`withTaskGroup(of:)` leaks huge amounts of memory, but only on linux

i’ve been spending a couple of days debugging a memory leak in my application, which leaks over 300MB of memory per second. i was able to isolate the issue to a call to withTaskGroup(of:), which looks pretty much like this:

    private 
    func peg<Client>( ... , using client:Client, as:Client.Type,
        whenever instructions:
        @Sendable () async -> (price:Decimal<Int64>, indicators:T)?) 
        async -> [Fill<T>]
        where Client:Executor
    {
        let pollster:Task = .init
        {
            while self.closed < size 
            {
                await self.poll(using: client)
            }
        }
        while self.closed < size
        {
            ...
        }
        ...
        let _:Void          = await pollster.value
        ...
    }
    private 
    func poll<Client>(using client:Client) async 
        where Client:Executor
    {
        await withTaskGroup(of: Order.self) 
        { 
            (group:inout TaskGroup<Order>) in
            for identifier:Int64 in self.orders.keys
            {
                group.addTask 
                {
                    await client.status(order: identifier)
                }
            } 
            for await order:Order in group 
            {
                ...
            } 
        }  
        await Task.yield()
    }

originally, i thought the issue was in the tasks being added to the task group, but i found that the memory leaks (at the same rate!) even when no tasks are added at all, and even when the return type is set to Void:

    private 
    func poll<Client>(using client:Client) async 
        where Client:Executor
    {
        // still leaks!!!
        await withTaskGroup(of: Void.self) 
        { 
            (group:inout TaskGroup<Void>) in
        }
        await Task.yield()
    }

the only thing that stops the memory leak is removing the call to withTaskGroup(of:) entirely.

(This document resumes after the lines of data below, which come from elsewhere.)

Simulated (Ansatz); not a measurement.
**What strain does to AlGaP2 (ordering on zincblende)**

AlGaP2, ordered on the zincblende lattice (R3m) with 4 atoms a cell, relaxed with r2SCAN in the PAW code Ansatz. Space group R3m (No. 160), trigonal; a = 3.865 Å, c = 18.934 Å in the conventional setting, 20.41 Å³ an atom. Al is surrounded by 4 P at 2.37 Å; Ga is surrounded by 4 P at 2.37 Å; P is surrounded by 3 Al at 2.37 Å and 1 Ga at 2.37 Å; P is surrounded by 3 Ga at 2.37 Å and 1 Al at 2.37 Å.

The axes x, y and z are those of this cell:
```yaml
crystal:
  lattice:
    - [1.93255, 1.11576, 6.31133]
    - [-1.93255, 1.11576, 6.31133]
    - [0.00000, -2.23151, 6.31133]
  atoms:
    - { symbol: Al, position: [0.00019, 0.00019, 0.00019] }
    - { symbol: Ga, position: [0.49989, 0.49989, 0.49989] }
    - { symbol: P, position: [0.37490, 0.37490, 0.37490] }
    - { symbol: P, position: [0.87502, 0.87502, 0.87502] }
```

i have also tried profiling the application on MacOS with Instruments, but the memory leak does not seem to occur on MacOS, only on Linux builds.

anyone have any ideas what’s going on here?

2 Likes

i’ve got the issue reduced to the following repro:

// taskgroup.swift 

@main 
enum Main 
{
    static 
    func main() async
    {
        while true 
        {
            await withTaskGroup(of: Void.self) 
            { 
                _ in
            } 
        }
    }
}
$ swiftenv local DEVELOPMENT-SNAPSHOT-2021-09-07-a
$ swiftc -parse-as-library -O taskgroup.swift 
$ ./taskgroup

on my machine, this test program leaks over 3.5 GB of memory per second…

1 Like

Thanks for the report we had a bug about child tasks leaking that we fixed here: https://github.com/apple/swift/pull/39158

The fact that there’s a leak with no tasks added at all seems super weird… thanks for reporting, well have to have a look.

1 Like

update: i just tested with yesterday’s nightly (8e4054f), which includes PR #39158, and the issue still appears to be present.

1 Like

Thanks for confirming, I’ll have a look on Monday after vacation. Thanks again for spotting this.

3 Likes

Hi there, I confirmed the issue on linux and am looking into it.

3 Likes

Terribly silly bug... thanks for reporting, we were able to track it down and fix it: [Concurrency] Don't leak groups - call the destructor explicitly by ktoso · Pull Request #39295 · apple/swift · GitHub

This will be fixed in upcoming releases.

Thanks again for the report!

5 Likes

perfect! this was a showstopper for one of my projects… thank you so much!

any idea where I can get my hands on a toolchain containing the fix? the nightlies on swift.org haven’t been updated since last thursday.

1 Like

Sadly I don’t know when there will be a nightly toolchain with this, hopefully soon.

In the meantime there is a toolchain for linux in this PR [Concurrency] Don't leak groups - call the destructor explicitly by ktoso · Pull Request #39295 · apple/swift · GitHub

1 Like

that looks like a 16.04 toolchain, is there a toolchain for 20.04?

Sorry, no. You’ll have to wait for the nightlies.

i’m trying to build the toolchain locally in the meantime, but i’m running into SR-14710 :/ (symlinking .swiftenv to the toolchain didn’t work). the error output suggests the flag --skip-early-swift-driver, but this doesn’t seem to be a valid option for utils/build-toolchain. do you know of a workaround?

it is also complaining about .distcc/zeroconf/hosts contained no hosts; can't distribute work, but i am not even using the --distcc flag…